On December 2, 2013, the day this photo was shot there were no apparent precautions being taken to limit public exposure–not any of the precautions often used in similar situations elsewhere were in evidence. The contractors could have taken common sense measures like wetting down the concrete, or erecting a wind curtain, or even ceasing crushing operations when the wind blows towards either the residential area or the busy Beltline Highway to limit public exposure to this hazardous material.
What Other Hazardous Materials Were Released?

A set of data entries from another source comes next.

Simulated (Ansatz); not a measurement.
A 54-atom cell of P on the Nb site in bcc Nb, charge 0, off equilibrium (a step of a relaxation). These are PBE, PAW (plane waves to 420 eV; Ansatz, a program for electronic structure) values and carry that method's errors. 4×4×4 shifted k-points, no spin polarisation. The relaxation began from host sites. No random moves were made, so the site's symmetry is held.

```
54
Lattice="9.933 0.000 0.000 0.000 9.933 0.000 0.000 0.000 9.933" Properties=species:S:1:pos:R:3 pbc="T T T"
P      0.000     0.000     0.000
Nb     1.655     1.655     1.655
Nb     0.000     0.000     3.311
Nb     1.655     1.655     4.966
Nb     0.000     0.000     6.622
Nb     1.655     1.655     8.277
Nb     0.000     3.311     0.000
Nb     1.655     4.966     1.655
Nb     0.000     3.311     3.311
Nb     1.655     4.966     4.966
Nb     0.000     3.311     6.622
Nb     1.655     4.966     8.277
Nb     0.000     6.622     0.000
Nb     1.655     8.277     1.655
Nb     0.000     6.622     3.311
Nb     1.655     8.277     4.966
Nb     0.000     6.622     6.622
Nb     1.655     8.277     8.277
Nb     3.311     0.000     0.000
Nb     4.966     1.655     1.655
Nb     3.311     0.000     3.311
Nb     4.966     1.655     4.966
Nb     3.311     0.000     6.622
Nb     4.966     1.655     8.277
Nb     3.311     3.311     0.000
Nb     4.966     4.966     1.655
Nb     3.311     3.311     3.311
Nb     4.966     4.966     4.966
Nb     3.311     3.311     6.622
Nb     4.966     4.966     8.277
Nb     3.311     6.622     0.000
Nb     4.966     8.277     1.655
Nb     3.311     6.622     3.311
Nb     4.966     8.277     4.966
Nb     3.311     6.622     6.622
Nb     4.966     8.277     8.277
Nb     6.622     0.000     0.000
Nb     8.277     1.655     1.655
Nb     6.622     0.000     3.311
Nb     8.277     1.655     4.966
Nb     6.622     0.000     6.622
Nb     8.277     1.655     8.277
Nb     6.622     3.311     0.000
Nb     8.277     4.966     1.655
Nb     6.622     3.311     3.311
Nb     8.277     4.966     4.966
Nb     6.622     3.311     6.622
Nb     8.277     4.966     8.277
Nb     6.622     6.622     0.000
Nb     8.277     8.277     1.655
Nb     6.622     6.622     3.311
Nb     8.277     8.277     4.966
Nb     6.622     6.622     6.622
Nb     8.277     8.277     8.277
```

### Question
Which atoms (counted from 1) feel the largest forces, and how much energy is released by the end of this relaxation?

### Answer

Beyond the concrete dust what other hazardous materials were released into the environment by this project? We don’t know but construction rubble from projects like this could contain asbestos and/or lead.
Environmental and Social Injustice
Highway reconstruction projects like the one at Verona Road land a triple-whammy on an already poor and disadvantaged neighborhood like the Allied Drive/Dunn’s Marsh Neighborhood. The poor and minority residents of neighborhoods like Allied Drive/Dunn’s March thus bear a disproportionate share of the impacts and receive few of the benefits.
The first blow is that these neighborhoods bear the brunt of the disruption and direct impacts; secondly, residents of neighborhoods like Allied Drive endure the burden of the environmental and public health impacts; and thirdly, on top of all that, because their car ownership is relatively low, residents of these under-privileged neighborhoods receive few of the benefits of shiny, new, high-speed highways. They don’t even have a grocery store within walking distance. Read more about environmental justice issues here.
No More Excuses, Please!
David Thompson’s photos illustrate a range of environmental and public health offenses that if not illegal, at least ignore common sense precautions, and are ultimately environmentally immoral. Click here to see David’s photos. The documented site conditions suggests a certain level of neglect and carelessness, possibly facilitated by weak supervision, and a lack of code enforcement. I do not known if the site conditions here are considered “business as usual” for highway construction projects or whether they are the result of an aberration of this particular project. Either way the site has to be fixed. City and State officials have to step up and take responsibility and not just accepting “my dog ate my homework” type excuses.
Recent Allied Drive Housing Initiatives
The Allied Drive neighborhood is always on the radar of Madison’s political leaders and sometimes seems to even make it onto the to-do list as an action item. In 2007 Paul Soglin, Madison’s past and present mayor, wrote about the needs of the Allied Drive neighborhood for jobs and economic stability on his Waxing America in an entry titled: “Madison’s Allied Drive Needs Far More Than Improved Housing and Social Services.”
Admittedly, Madison has initiated some programs to provide high quality apartments and single-family homes (click here to see a 2010 description of one such program for home ownership) and click here to see an update on the latest Allied Drive home ownership program from November of 2013. These initiatives are welcome and wonderful but they don’t do any good for the Madison citizens who still live along Britta Parkway and environs.
And yes, Mayor Cieslewicz had good intentions and Mayor Soglin was right, but without environmental and social justice the Allied Drive/Dunn’s Marsh Neighborhood will just stay a political campaign talking point.